ATLANTA – Delta Air Lines' (DAL) warning of the possibility of bankruptcy doesn't necessarily mean the end is near, but it suggests the company's survival rests on reducing pilot costs within the next few months, industry observers said Tuesday.
Joel Denney, an airline analyst for Piper Jaffray & Co. (search) in Minneapolis, said he still believes the Atlanta-based carrier will ultimately reach an agreement with its pilots, who are among the highest paid in the industry.
"The question is, 'At what point do you draw a line in the sand?' " Denney said.
Clinton Oster, an Indiana University professor who specializes in airline economics, said that while Delta has enough cash to last until the summer 2005, it wouldn't be wise for the airline to wait that long to file for bankruptcy if it can't get an agreement.
"What would be the point if you know you're in a situation where you're going to continue to burn cash and there's no prospect of turning things around?" Oster said. "Why wait until you run out of cash? That just makes your recovery that much harder."
Delta has said repeatedly that it would fight to avoid bankruptcy. But on Monday, it signaled in a regulatory filing that it may have to file for bankruptcy protection if it doesn't get wage concessions from pilots.

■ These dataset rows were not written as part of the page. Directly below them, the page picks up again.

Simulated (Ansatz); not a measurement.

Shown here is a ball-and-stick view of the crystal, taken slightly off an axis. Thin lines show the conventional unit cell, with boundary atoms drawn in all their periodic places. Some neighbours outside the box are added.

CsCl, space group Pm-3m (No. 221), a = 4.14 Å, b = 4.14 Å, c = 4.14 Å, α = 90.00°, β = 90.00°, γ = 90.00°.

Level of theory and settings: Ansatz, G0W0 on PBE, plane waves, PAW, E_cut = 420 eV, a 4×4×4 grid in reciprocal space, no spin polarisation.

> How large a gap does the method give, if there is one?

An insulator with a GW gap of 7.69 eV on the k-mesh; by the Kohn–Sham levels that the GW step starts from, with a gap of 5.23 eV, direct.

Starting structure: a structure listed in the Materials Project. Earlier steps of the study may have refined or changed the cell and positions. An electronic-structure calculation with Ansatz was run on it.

Spokesman Anthony Black said Tuesday the airline had nothing new to add. A spokeswoman for the pilots union could not be reached for comment. On Monday, the pilots union said in a statement that it is willing to assist Delta in cutting costs and has attempted to negotiate with the company.
The nation's third-largest airline has lost more than $3 billion and laid off 16,000 employees in the last three years.
The company is seeking a 30 percent pay cut from pilots, who are offering only 9 percent and to forego a 4.5 percent raise they were to have received earlier this month.
According to the union, the annual payroll for 7,800 pilots was $1.5 billion prior to May 1, when pilots were due a 4.5 percent raise. Based on those numbers, the average annual pilot's salary would appear to be about $192,000 before the May raise, but company and union officials have refused to give a specific average. Another 1,060 Delta pilots are on furlough, but are expected to be called back in stages.
Alan Bender, a professor of airline economics at Embry-Riddle Aeronautical University (search) in Daytona Beach, Fla., said that major carriers in general have been struggling amid pressure from low-fare airlines, but he believes Delta's situation has been made worse by the pay issue and customer service concerns.
"Is there any other legacy carrier under quite the pressure Delta is? I'd say no," Bender said. "One, there are very few markets that they don't face competition from low cost airlines. And, two, their reputation for superior quality no longer exists."
As for the possibility of bankruptcy, Bender said he believes Delta has only six months left to reach a deal with pilots. Denney agreed that time is of the essence for Delta if it is to avoid bankruptcy.
"I don't think it's a matter of weeks, it's probably more like months," Denney said. "They're getting down to the point where they have to determine, Are they going to be able to get cost cuts outside of bankruptcy? If not, file and move forward."
In trading on the New York Stock Exchang (search), Delta shares rose 6 cents to close at $4.60.